To recap, here’s the complete program.

a_words = set()
g_words = set()
s_words = set()
e_words = set()
w_words = set()
t_words = set()

wordlist = open('/usr/share/dict/words')

for word in wordlist:
  word = word[:-1]
  if len(word) == 4:
    first_letter = word[0]
    if first_letter == 'a':
      a_words.add(word)
    elif first_letter == 'g':
      g_words.add(word)
    elif first_letter == 's':
      s_words.add(word)
    elif first_letter == 'e':
      e_words.add(word)
    elif first_letter == 'w':
      w_words.add(word)
    elif first_letter == 't':
      t_words.add(word)

wordlist.close()

for a_word in a_words:
  for g_word in g_words:
    for s_word in s_words:
      e_word = 'e' + a_word[1] + g_word[1] + s_word[1]
      w_word = 'w' + a_word[2] + g_word[2] + s_word[2]
      t_word = 't' + a_word[3] + g_word[3] + s_word[3]
      if e_word in e_words and w_word in w_words and t_word in t_words:
        letters_used = set(['n', 'e', 'w', 't'])
        any_duplicates = False
        for letter in a_word + g_word + s_word:
          if letter in letters_used:
            any_duplicates = True
            break
          else:
            letters_used.add(letter)
        if any_duplicates == False:
          print a_word, g_word, s_word, e_word, w_word, t_word

Put this program in a file named puzzle.py and run it with python puzzle.py. On my computer, /usr/share/dict/words contains 470 four-letter words starting with a, 359 starting with g, and 634 starting with s, and it took about two minutes and a quarter for this program to test all of the 470×359×634 combinations. (We could make this program much faster, but at the expense of clarity and simplicity.) In the end it produced this solution:

achy grip sumo ecru whim typo

which is the same solution that Will Shortz gave on the air a week later.

(Actually, my computer produced two solutions, because /usr/share/dict/words includes a lot of questionable junk in its quest to be comprehensive. The other solution was “achy goup sld. ecol whud typ.”)

Update: As a couple of friends have pointed out, the Mac OS X version of /usr/share/dict/words does not include all the words needed to find the solution! I ran mine on Linux, which does.

Counterintuitive counting

You know those greedy media companies who are so afraid of relaxing control over every aspect of a book’s/song’s/movie’s commercial life that they crush innovators trying to add value, sue the fans on whom their livelihood depends, subvert public policy, poison international treaties, and spend more money on lawyers and lobbyists than on, you know, actually producing more of the content they guard so jealously?

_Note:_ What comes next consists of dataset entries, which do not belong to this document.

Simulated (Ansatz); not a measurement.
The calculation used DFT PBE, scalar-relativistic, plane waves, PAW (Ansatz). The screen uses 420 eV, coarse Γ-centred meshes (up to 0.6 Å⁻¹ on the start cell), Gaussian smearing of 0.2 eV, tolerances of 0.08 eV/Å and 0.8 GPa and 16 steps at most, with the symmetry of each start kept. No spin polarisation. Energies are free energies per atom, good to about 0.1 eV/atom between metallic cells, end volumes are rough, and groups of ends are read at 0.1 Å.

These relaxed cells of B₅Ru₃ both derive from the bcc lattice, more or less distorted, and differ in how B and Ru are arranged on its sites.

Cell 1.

I have a data point for them.

Fourteen years ago I wrote a book called Writing GNU Emacs Extensions. It was a technical book on an obscure topic, with a decidedly limited audience. I had some modest income from it for a few years, then the royalties petered out to less than nothing — not surprising, since it had become very outdated with respect to the latest versions of Emacs, the technology it described.

Around that time, eBooks were starting to get big. My publisher, O’Reilly, asked whether I would consent to making my book available online, at a lower sale price, in a format that would all but ensure the spread of pirated copies. Why not, I thought, and agreed.

Sure enough, pirated copies of my book now exist on the web, but something else happened — sales began to increase again. My royalties went from a low point of negative $1.71 for 3q2006 to a whopping $78 in the check I received yesterday! …OK, $78 isn’t exactly whopping, but it’s positive — much more so than -1.71 — and represents a sales volume for my old, outdated, limited-appeal book that O’Reilly and I haven’t seen in probably ten years.

So greedy media companies, relax your intellectual property sphincters, let the content flow, and enjoy the multiplier effect that comes from making your titles more available instead of less. For as Princess Leia™ warned, “The more you tighten your grip, Tarkin,™ the more star systems will slip through your fingers.” (® and © 1977 Lucasfilm Ltd. and 20th Century Fox.)

What a decade and a quarter can do

Halloween, 1998: I take a weekend trip to San Diego with my girlfriend, Andrea, and a few other friends. Money’s tight, in part because I haven’t drawn a salary from my struggling startup company for over two years, but that’s OK: our friends, most of whom are graduate students, are all broke too, so we crash in the living room of a couple we’ve come to see. We visit the San Diego Zoo, where I meet and feed a baby giraffe. My friend Paul captures the event (and much else from the weekend) on an amazing new device: an SLR camera body that has been partially hollowed out and fitted with a digital sensor and a small LCD display on the back (since the prism is gone and the viewfinder no longer works). It’s borrowed from the university where he works, which custom-built it for about ten thousand dollars. He shares the resulting digital photos with the rest of us by putting them on his department’s web server, but only temporarily because they take up so much disk space that he has to delete them after a few weeks.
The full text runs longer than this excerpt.